City Model

I got a nice Christmas gift.
I love it.

This is a Sonar plugin that has been developed by eXcentia, a spanish company located in the beautiful city of Valencia, that you already know if you are interested in sport events like America’s cup, Formula 1 or Moto GP racings and, last but not least, is also famously renowned for its … paella.

This Sonar extension, based on WebGL, is part of eXcentia’s framework QAlitaX. It provides a 3D visual representation of an application, using Sonar metrics to model it as a city. You can find it here on eXcentia web site.

Currently, it is available for Java source code, and here is an example from this same page, that perfectly describes how it works:

  • Packages are represented as a district.
  • Classes are represented as a building.

For each class:

  • The height of the building is the number of lines of the class.
  • The width of the building is the number of the methods of the class.
  • The colour of the building is the complexity.

Allright. Now, this is not only pretty and fun, this is also very useful.

Usually, when you have to make an assessment on an application, you will not have much information about it. Not that your customer does not want to provide you data, but because most of the times he cannot – why do you think he wants an assessment?

So the first thing you want to know about it is: what kind of beast are you facing? Is it a big huge monster application? Is it some tricky vicious bag of code with a lot of different complex tiny pieces? What you could do is to qualify the delivery, list all the files and take some notes like:

  • How much folders: gives an idea of the number of packages.
  • How much files, and which folders have the highest numbers, in order to identify as soon as possible the packages with a lot of classes and functionalities.
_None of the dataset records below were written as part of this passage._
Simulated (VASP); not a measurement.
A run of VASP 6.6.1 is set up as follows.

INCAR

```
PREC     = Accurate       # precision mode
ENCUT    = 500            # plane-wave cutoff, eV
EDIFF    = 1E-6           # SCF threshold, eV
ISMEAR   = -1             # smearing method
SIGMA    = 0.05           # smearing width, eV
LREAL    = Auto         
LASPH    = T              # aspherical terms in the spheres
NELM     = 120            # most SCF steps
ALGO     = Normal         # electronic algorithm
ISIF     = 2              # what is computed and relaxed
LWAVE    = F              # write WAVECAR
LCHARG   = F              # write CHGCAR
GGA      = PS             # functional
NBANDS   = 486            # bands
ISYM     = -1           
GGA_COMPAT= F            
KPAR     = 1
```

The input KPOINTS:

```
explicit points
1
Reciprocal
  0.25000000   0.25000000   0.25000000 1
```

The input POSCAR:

Now, I can get very easily these informations and more, without any pre-analysis investigation and, s’il vous plaît, as a 3D representation. Let’s take an example where you just have received code and no documentation.

Here is an application with 3 main folders: common, client and server. I just analyzed the first one, and instead of browsing directories, I point on any ‘district’ to get an idea of how many packages can be found into this folder, and how many classes into each package. In this example, we can see one package with an unique class that looks small and not complex, which Sonar confirms: only 5 methods in few lines of code and almost no complexity. I can also point to some unusual component like this one with a lot of setters and getters in several hundreds lines of code and no complexity. A component with a big data structure, easy to read, easy to maintain. QA team: test only values.
The big tower behind: lot of LOCs, another whole lot of a structure of data and accessors, but also complexity and… some critical and major defects. This one will go directly into action plan: 2 critical defects that could impact security, a lot of private fields to be replaced by constants, and some methods to be splitted into several ones in order to reduce complexity and improve readability and maintainability.

 

You think this one was a monster? Now, look at that. I have been adding the ‘client’ folder to the analysis and this is not exactly LittleTown.

See (on the left) how our first ‘common’ package looks small now.

 

 

 

An upper view helps me to get a look at the internal structure, the number and dimensions of classes and identify some components to investigate later.

Did I forget to mention that you can rotate the image in any direction?

 

And now, the whole enchilada with all the three parts of the application.

We finally added the ‘server’ directory to our analysis and now we have the full picture.

You can visually guess where you should investigate, no?

This last district bigger, higher, heavier.

 

And we can quickly spot some interesting classes.

The big red tower is the logical component of this thin green arrow which is its form. I am curious to know what functional entity is hiding behind.

Well, having a look at the source code into Sonar, this is the component representing the final user, around 8 000 lines of code and, look at that:

  • Most complex: more than 1 200 points of Cyclomatic Complexity.
  • With the most duplicated code.
  • And the most violations, including 4 blockers.

Yes, we got a champ.

The City Model plugin is not only really fun to play with, it is also extremely useful. Sonar takes around 10 mn to analyze the 150 kLOC and 500 classes of this Extranet application. Really quick.

Instead of having a couple of hours browsing through folders and taking notes, I go directly into incremental analysis and will conduct my exploration into a 3D representation of the source code.

I can spot immediately the different parts to investigate, the density of each package, the granularity of the components, which ones are more particularly interesting to verify. Sure, I will go into defects and a more precise evaluation later.

Now the City Model plugin gives me a very useful overview of the application and allow me to gain time and precision with a much more efficient pre-assessment investigation.

Very good job eXcentia. Very nice gift.